NEW DELHI (Reuters) - India’s exports fell nearly 5.5 percent in June due to weak demand from Europe and the United States, a trade ministry official said, adding pressure on Asia’s third-largest economy.
Imports also fell sharply, however, thanks in part to lower global oil prices, and narrowing the trade deficit to $10.3 billion compared to the previous month, something of a silver lining that may help assuage concerns about India’s balance of payments.
Exports were down 5.45 percent to $25.1 billion in June from a year earlier, while imports fell 13.46 percent, Anup Pujari, director general of foreign trade told reporters on Friday, citing provisional data. The final numbers will be published next month.
“World over, there has been a tremendous dip in the world trade,” Trade Secretary S. R. Rao said at the same event. He warned that the debt crisis in Europe, which accounts for a third of India’s trade, showed no sign of a resolution.
“In the euro zone, we don’t see any finality. Apart from distress in Greece, now we find that both in Spain and Italy also their borrowings are more than their actual GDP.”
“The sad news is that the U.S. market is also contracting,” he said, forecasting up to two years of depressed trade.
Exports account for more than a fifth of India’s GDP.
Other Asian exporters also reported gloomy news on Friday as global demand sputters, with China’s second-quarter growth slowing to a three-year low and South Korea’s central bank cutting its GDO growth forecasts for the year. Singapore reported a surprise contraction.
India’s current account deficit touched a record high in the March quarter, keeping the balance of payments in deficit for the second quarter in a row.
The widening current account deficit has weighed on the rupee, pulling the currency to a record low of 57.32 to the dollar on June 22.
India’s economic growth has slowed to its worst pace in nine years and inflation is stubbornly high. Economists say an uptick in industrial output is too small to signal a recovery.

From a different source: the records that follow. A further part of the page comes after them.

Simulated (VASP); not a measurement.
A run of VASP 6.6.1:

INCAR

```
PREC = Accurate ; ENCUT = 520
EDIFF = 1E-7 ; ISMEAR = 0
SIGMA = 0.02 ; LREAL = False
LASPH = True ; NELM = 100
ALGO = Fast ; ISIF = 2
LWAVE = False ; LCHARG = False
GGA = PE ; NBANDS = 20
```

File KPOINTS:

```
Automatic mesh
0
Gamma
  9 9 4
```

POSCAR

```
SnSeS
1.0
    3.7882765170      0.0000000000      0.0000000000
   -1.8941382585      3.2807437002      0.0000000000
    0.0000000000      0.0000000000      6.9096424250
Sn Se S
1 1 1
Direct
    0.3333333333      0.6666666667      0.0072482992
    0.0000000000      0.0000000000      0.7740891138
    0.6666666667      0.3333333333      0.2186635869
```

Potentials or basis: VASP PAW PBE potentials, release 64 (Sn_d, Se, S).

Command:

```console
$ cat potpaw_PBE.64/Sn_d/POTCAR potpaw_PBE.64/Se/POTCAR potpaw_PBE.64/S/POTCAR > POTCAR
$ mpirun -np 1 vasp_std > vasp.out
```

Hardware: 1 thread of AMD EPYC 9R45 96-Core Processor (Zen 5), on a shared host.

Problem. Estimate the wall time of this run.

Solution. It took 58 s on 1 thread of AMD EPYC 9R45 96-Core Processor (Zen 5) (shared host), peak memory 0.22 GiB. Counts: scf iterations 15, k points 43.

After recording strong growth for much of last year, India’s overseas sales tanked in March and have risen only one month since. Exports between April and June fell 1.7 percent, totalling $75.2 billion.
Exports in sectors where India had shown strong growth last year, engineering goods and petroleum products, fell in June.
The Asian Development Bank on Thursday cut its 2012 growth forecast for India to 6.5 percent from a forecast of 7.0 percent made in April.